How credible?

How credible?

It’s at this point in the Scandal in Boston that real injustice could happen. Over a year after this whole thing exploded we still have people filing new complaints against priests and how do we know that some of them aren’t just con-artists looking for a quick settlement?

I won’t judge any of the recent accusations made against priests because I don’t have the data, but let me tell you a story that I was told recently. There was a priest who was approached last summer by a young man, the son of a couple he knew many years ago. Now this young man demands a payment of $60,000 from the priest. Why? Because, he says, the priest used to come over to his house all the time and drink with his mother and they drank too much and that affected his upbringing. The priest consults a lawyer who says the accuser is all wet and has no case. Fast forward six months. The young man now has a sleazy lawyer who’s face is all over the news and who represents dozens of victims of sex abuse. This man is suing the priest for “abuse” although the details of the case are shadowed and unclear. The priest’s name is splashed all over the papers and TV. What does the priest do? What does the archdiocese do? What do we do?

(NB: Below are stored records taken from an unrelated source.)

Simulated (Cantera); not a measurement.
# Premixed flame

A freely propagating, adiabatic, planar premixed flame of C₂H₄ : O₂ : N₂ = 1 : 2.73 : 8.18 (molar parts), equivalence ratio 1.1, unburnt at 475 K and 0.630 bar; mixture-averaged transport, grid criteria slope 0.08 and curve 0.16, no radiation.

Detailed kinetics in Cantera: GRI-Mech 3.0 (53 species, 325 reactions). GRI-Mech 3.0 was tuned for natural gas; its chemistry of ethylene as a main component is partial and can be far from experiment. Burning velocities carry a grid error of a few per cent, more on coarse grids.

Perhaps the priest had a drinking problem at one time. Perhaps his relationship with the woman was inappropriate because of the drinking, even if nothing more than that happened. That’s all wrong, but what cause does this guy have to sue the priest?

The problem remains that in the current climate sorting out credible accusations versus non-credible ones is becoming increasingly difficult. And if the accusation is deemed non-credible, yet the lawsuit goes forward, what does that mean for the priest’s ministry? And with the names of the accused plastered everywhere as soon as the suits are filed, how can they ever reclaim their good reputation if they are innocent?

Another thing disturbs me about the recent rash of lawsuits. A lot of them are against priests who are now dead. Eight of the 12 priests named in Garabedian lawsuits yesterday are dead. How can these cases be proven? Do they have witnesses? Physical evidence? Or are they just going to hope that the Church knuckles under and settles everything to make it go away? I hope not. In cases where there is obvious wrongdoing, i.e. where the pervert admits his sins, I think settlements should be made. But where a difficult-to-prove accusation is made against a dead man, I think the Church should demand the highest burden of proof.